Alabama jails children? Some third-world country shit.

[-] can@sh.itjust.works 13 points 10 months ago
[-] init@lemmy.ml 4 points 10 months ago

Alabama literally just executed a man last week with Nitrogen despite the UN declaring it would be torture. Guy apparently writhed in pain for 20 minutes. This is third-world theocracy shit.

[-] datelmd5sum@lemmy.world 6 points 10 months ago

Source? People get killed with nitrogen all the time. It's supposed to be painless.

[-] name_NULL111653@pawb.social 16 points 10 months ago

There was no oxygen and CO2 scrubbing... Just a mask with nitrogen. The lungs exhale a mixture of oxygen and CO2, which, if not scrubbed from the chamber, will be breathed again. So in essence they asphyxiated him with his own CO2, and he died of slow CO2 poisoning as reused oxygen ran out (an extremely painful way to die). If they had done it in a hypobaric chamber and actually actively removed CO2 it would have been painless like passing out in an airplane cockpit. So yeah they somehow managed to botch a nitrogen execution with their hillbilly engineering...

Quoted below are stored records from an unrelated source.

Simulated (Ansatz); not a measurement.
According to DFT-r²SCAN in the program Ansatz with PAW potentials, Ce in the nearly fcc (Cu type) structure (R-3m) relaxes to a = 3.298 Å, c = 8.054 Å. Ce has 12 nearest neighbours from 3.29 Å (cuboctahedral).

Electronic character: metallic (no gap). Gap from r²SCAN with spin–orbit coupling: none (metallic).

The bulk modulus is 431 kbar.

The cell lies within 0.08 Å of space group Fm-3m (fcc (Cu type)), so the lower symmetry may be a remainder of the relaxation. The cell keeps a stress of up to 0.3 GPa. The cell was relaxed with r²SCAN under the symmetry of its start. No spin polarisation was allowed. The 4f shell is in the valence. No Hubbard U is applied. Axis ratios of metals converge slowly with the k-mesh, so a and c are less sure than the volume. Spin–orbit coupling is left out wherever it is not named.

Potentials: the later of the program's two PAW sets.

[-] captain_aggravated@sh.itjust.works 4 points 10 months ago

An airplane cockpit is a mildly bad example, because even at airliner cruising altitude breathing the air is better than holding your breath; it may take a minute or two to lose consciousness, and you'll get to enjoy the dizziness, disorientation, brain fog and headache for many seconds. There's also the lack of overall pressure; breathing at high altitude is a strange experience, you can feel the lower density. Especially since most people who arrive at 35,000 feet cabin altitude get there in a pressurized aircraft which accidentally loses pressure, which isn't a comfortable experience at all.

On the other hand, imagine this: you're a sailor on a big steel ship. There are void compartments in the hull that are sealed airtight. All the oxygen in the air in there is used up by the rusting steel walls, so now you've got a room that doesn't have any reason to lack oxygen, but it does. You're sent in there to do some maintenance or repair, you open up the hatch, climb inside, everything is fine, you get to the part of the compartment where you're supposed to work, it's dark so you don't notice your vision narrowing, you bend over to get a wrench out of your toolbox, you suddenly feel lightheaded, pass out, fall over and just fucking die. And so does the guy who comes in to try to help you. The air feels the same to breathe because it went from "almost all nitrogen" to "all nitrogen." The CO2 can freely leave your body and doesn't get re-breathed, so it doesn't hurt. In this "absolutely no oxygen in the air at all" environment, you actually exhale oxygen out of your bloodstream, so breathing will kill you faster than holding your breath.

Alabama basically put the guy's head in a bag with extra steps; because he could breathe his own exhaled O2 and CO2, It killed him slowly and it hurt the whole time. "Botched" is the word for it.

[-] init@lemmy.ml 6 points 10 months ago

I'm familiar with hypoxia and the difference between nitrogen and carbon dioxide, so in theory, I agree with you and the Alabama officials.